For its launch, BICAS has released its first call for proposals for current and recent PhD candidates, with a deadline of 1 February 2014.

The BICAS Research Agenda

Critical theoretical and empirical questions about the origins, character and significance of complex changes underway need to be investigated more systematically.

BICAS is an ‘engaged research’ initiative founded on a commitment to generating solid evidence and detailed, field-based research that can deepen analysis and inform policy and practice. In BICAS we will aim to connect disciplines across political economy, political ecology and political sociology in a multi-layered analytical framework, to explore agrarian transformations unfolding at national, regional and global levels and the relationships between these levels.

BICAS promotes critical and collaborative research to deepen understanding and to inform responses at local, national, regional and global levels. Our concerns are threefold:

  1. bicaslogoelementto promote world-class cutting edge research, expanding the frontier of knowledge on contemporary agrarian change, grounding this within our respective countries and regions, and building on our and others’ knowledge of agrarian change nested at these national and regional levels, in order to generate new insights, critiques and conversations about emerging global agrarian transformations, its drivers and its implications;
  2. to facilitate graduate student exchanges, comparative analysis and research collaboration among the BRICS and MICs countries, thereby improving scholarship and strengthening the next generation of intellectuals concerned with agrarian change and with the politics and economics of land, food and agriculture;
  3. to respond to the challenges faced by civil society organisations of how to respond to a more polycentric world, to address questions of CSOs and global governance, and to inform strategic thinking within these movements.

BICAS is founded on a vision for broader, more inclusive and critical knowledge production and knowledge exchange. We are building a joint research agenda based principally on our capacities and expertise in our respective countries and regions, and informed by the needs of our graduate students and faculty, but aiming to scale up in partnership and in dialogue with others. Our initial focus will be on Brazil, China and South Africa.

While we will build on a core coordinating network to facilitate exchange we aim to provide an inclusive space, a platform, a community, hence we invite participation.

Our Research Questions

BICAS sets out four clusters of research questions around which we are organising our research and our engagements with one another, and on which we will promote further research and dialogue.

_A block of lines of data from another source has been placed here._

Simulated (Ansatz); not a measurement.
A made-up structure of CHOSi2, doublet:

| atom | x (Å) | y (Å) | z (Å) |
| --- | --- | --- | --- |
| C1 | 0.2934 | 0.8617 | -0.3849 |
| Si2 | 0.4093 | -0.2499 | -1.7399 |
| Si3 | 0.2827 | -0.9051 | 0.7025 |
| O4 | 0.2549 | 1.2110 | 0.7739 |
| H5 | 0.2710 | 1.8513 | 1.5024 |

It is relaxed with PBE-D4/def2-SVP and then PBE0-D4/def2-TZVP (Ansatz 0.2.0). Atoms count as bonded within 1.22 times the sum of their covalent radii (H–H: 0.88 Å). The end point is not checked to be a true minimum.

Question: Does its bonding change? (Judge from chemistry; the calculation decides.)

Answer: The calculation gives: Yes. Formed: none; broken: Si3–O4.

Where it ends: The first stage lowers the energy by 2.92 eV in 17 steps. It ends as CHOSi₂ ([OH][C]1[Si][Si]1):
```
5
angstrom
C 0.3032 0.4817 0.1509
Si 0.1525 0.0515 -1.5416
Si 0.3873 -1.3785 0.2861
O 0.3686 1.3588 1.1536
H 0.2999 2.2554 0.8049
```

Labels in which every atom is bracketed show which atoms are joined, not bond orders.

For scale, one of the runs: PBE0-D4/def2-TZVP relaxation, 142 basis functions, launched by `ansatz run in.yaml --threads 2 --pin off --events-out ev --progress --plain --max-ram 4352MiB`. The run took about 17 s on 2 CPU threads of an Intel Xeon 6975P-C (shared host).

In taking forward this research agenda, we are building on and intending to extend the focus of existing knowledge about the BRICS. The rise of BRICS countries has been accompanied by the rise of interest and academic research initiatives in recent years. Most of these initiatives are Africa-centric, tracking the impact of several BRICS countries on Africa. In building our network, our research focus and analytical frameworks differ from other research on the BRICS in at least four ways:

  1. We are not primarily concerned with the BRICS as an organisation, but with the constituent countries themselves and the changes underway within their national territories, around them regionally (intra-regional), and their activities in other regions (inter-regional). Our aim is to ground our analysis at the national level in a critical understanding of agrarian, environmental, and agro-investment policies, and to linking this through macro-level analysis and specific case studies to changes elsewhere in their regions and other regions.
  2. We are pursuing research and analysis framed primarily within agrarian political economy; unlike most BRICS research partnerships, we are not conducting strategic studies nor focused on international relations (IR) explanations.
  3. We are scholars rooted in the contexts of the BRICS countries and their neighbours. These are considered the world’s new centres of capital accumulation, but they also need to become hubs for knowledge production, and BICAS is founded on a desire to shape the process and politics of knowledge production about the BRICS, from within them.
  4. We do not focus exclusively on the BRICS countries; rather, we want to examine them in relation to both the older conventional hubs of global capital in the North Atlantic, and the rising MICs.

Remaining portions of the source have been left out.